Let's take a look at the constitution and gun control. Let's look at it dispassionately if possible. This is taken from today's paper, which is, by the way, a very conservative leaning rag.
Those of us who didn’t sleep through our elementary school social studies classes remember there are three “separate but equal” branches of government in the United States. They are:
The legislative — the branch that makes laws.
The executive — the branch that enforces the laws made by the legislative branch.
The judicial — the court system, which determines whether the laws passed by the legislative are constitutional.
The 2nd Amendment to the Constitution is very clear, both in word and intent: The public has the right to own guns. You have the right to possess firearms to protect yourself.
The ultimate authority of the courts in interpreting the scope of those constitutional rights.
The United States Constitution was signed in 1787. That was before automobiles, telephones, airplanes, rockets, television, satellites, cameras, computers, the Internet, atomic energy, drones, antibiotics, X-rays, tape recorders, “sexting,” video recorders, video games, contraception — not to mention weapons that can fire dozens of rounds in mere seconds. Would that founding document been written any differently after all these inventions? If so, how?
we have a legislative system in place to write new laws to regulate use of this new technology and a court system to determine whether those laws meet constitutional muster.
Profound disagreements over how to maintain a lawful society that balances rights with responsibilities are inevitable. When those arguments are over and laws are in the books, it’s up to law enforcement to uphold those laws. That’s their role. They should leave the “political posturing” to the lawmakers and let the courts decide which laws are and aren’t constitutional.

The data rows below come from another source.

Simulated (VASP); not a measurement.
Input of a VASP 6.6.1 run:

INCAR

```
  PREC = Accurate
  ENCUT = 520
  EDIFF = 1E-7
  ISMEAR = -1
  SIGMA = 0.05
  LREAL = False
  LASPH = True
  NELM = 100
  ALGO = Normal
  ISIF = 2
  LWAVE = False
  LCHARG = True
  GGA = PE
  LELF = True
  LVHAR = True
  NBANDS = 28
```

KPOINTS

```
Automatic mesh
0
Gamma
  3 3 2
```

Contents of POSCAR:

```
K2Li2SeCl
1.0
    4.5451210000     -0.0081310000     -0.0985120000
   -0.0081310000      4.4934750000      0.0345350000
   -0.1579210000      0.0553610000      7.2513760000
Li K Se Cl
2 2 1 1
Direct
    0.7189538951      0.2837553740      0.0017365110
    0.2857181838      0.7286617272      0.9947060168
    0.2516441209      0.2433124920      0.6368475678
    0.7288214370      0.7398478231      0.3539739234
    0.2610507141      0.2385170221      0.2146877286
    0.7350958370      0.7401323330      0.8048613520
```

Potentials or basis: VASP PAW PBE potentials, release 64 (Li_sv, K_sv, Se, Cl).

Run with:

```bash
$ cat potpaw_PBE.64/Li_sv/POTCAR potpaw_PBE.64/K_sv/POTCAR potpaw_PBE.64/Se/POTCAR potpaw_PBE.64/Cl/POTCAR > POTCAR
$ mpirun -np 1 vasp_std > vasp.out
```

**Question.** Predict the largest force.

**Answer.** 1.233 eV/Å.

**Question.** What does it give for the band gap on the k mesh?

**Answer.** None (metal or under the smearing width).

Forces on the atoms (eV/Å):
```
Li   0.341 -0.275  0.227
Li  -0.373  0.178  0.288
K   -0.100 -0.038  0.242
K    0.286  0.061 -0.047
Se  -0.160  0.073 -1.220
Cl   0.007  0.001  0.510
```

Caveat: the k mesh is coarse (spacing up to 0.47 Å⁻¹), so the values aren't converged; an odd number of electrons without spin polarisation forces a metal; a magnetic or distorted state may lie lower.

So, when you read about those nutty sheriffs down south and here in the west making statements saying they are for or against gun control, it is not their place to say so one way or the other. The law enforcement people have to obey laws “that are on the books right now” no matter whether the laws are bad or good or even mediocre. If they do not, they are in violation of the Constitution of the United States and can be prosecuted for dereliction of duty. That is the law, like it or not.
I have heard management police officials say things that are totally out of their milieu of expertise and they are clearly not obeying the constitution they are obligated to defend. They should step out of the fray and let the courts decide what's right and what's wrong with present laws.